Dry Stone Walling Workshops are coming soon. Email Jo for more information: jhodgson


Ailsa Francis: A house, a developing garden and stunning stone work
By Ailsa Francis, Ottawa Citizen, January 29, 2015

Country Garden Transformation, Part 2: Stone Walls and Patio
By Ailsa Francis, HORTUS 2, November 10, 2014

A trade and a woman as tough as stone
The Low down to Hull & Back News, May 28 2014

Country Garden Transformation, Part 1: Stone Walls and Patio
By Ailsa Francis, HORTUS 2, November 18, 2013

Briton brings art of dry stone walling to Canada

Dry Stone Walling, courtesy Jo Hodgson
by Ailsa Francis, November 29th, 2011

A garden to enjoy --
in every season

by Ailsa Francis, August 11,2011
“This was a backyard that I first met last autumn ...”

As seen in Style at home
April 2010

Nanatsiaq News
July 20, 2007

Jo Hodgson - The strength of stone
by Kate Aley, West Quebec Post, 2007
Joe Hodgson

Fittingly, the steps leading up to the entrance of Jo Hodgson's front door are of stone. At first they are unprepossessing; just grey granite, dark with the mid November drizzle. But on closer inspection, it's apparent that no mortar binds the stone and no cement fixes them in place.

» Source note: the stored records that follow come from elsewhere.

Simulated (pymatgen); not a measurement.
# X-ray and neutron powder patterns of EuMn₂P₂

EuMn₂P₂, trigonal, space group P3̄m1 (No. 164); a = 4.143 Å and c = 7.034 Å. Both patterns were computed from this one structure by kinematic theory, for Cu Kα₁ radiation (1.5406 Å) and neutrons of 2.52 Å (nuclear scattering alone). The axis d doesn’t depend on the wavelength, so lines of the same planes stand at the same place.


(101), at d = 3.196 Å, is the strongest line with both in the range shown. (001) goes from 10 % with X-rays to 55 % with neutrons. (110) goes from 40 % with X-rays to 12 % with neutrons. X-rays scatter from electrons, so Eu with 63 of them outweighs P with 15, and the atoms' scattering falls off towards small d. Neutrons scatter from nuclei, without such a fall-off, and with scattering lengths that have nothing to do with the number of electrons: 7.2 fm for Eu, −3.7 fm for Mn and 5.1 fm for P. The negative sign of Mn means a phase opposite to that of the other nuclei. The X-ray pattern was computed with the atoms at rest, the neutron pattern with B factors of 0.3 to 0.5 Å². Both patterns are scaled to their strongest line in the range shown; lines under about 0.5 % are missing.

They just hold together, a testament to Jo's skill as a dry stone wall builder.

Originally from Derbyshire, England, Jo came to Wakefield four years ago. "I didn't know anything about the area, but I knew I wanted to live somewhere with plenty of scope for outdoor activities and I needed to find somewhere with stone!"

Jo first learned the art of building with dry stone in her early teens, living on her family farm in Glossop, near the famed Peak District National Park. "We had a sheep farm with a lot of walls made of grit stone and limestone. A local farmer, Ben Cook, who was 70 years old, came one day to ask if he might rebuild some walls for us; for free, just because he loved dry stone walling. My sister and brother and I were sent to help and it started there." Jo's younger sister Sal is also a well known dry stone waller in the UK and still lives on the family farm. Her brother Clive farms nearby. England has a long history of using local stone to make barriers to hold livestock. Universities, working with the Dry Stone Waller Association of Great Britain, now offer a practical course to teach the art. "The Association has been around since the 60's," explains Jo. "There are local chapters across the country and even around the world, and people meet for training days and competitions."

Stones for dry stone wall must be irregular and rough, rather than quarried and dimensioned. "If you start by cutting the stone, it's hard to stop doing it," she reasons. The smaller stones used in a wall weigh about a kilo; the largest might be half a tonne. The biggest wall Jo has built was 20 feet high, with a base of 15 -16 feet "This is an unusual job for a woman, still," she concedes. "But placing the stones has a lot more to do with skill and experience then it has to do with strength. Very large stones are put into place with heavy machinery, but the only tool a dry stone waller needs is a rock hammer, and that is used very sparingly. Sometimes teams of wallers might work together for a very big project, but it's usually a solitary job."

Jo and Sal still work together every year, when Jo returns to England during Canada's winter. "It's not so cold in England, so you can wall all year 'round, but here the stones get frozen to the ground and covered in snow." Going back also means that Jo doesn't take too much time off walling. "Selecting the stone and the speed you can work at comes from experience and constant usage of your skill," she states. "You get to know instantly which stone to use or discard when you work; you can't lose the skill but you can get rusty!"

Cold hasn't deterred Jo from getting her hands on rocks further north. She is currently working on a 3-year project to build a large amphitheatre as a meeting place in Iqaluit, Nunavut. "The project also serves to get Inuit trained as dry stone wallers," she says. "They have a cultural heritage of building with stone." The type of rock often dictates the style of building and the appearance of the wall, but the methods are the same. "You never stop learning - every stone creates a new problem. So you must find a way to build that won't make new problems!"

"In the UK, a dry stone wall might stand 90 years before it deteriorates, as there aren't such temperature extremes. But dry stone is perfect for Canada, as the wall is flexible and retains its strength during freeze and thaw. Dry stone has technical strength and aesthetic beauty, and dry stone wallers are passionate about their work."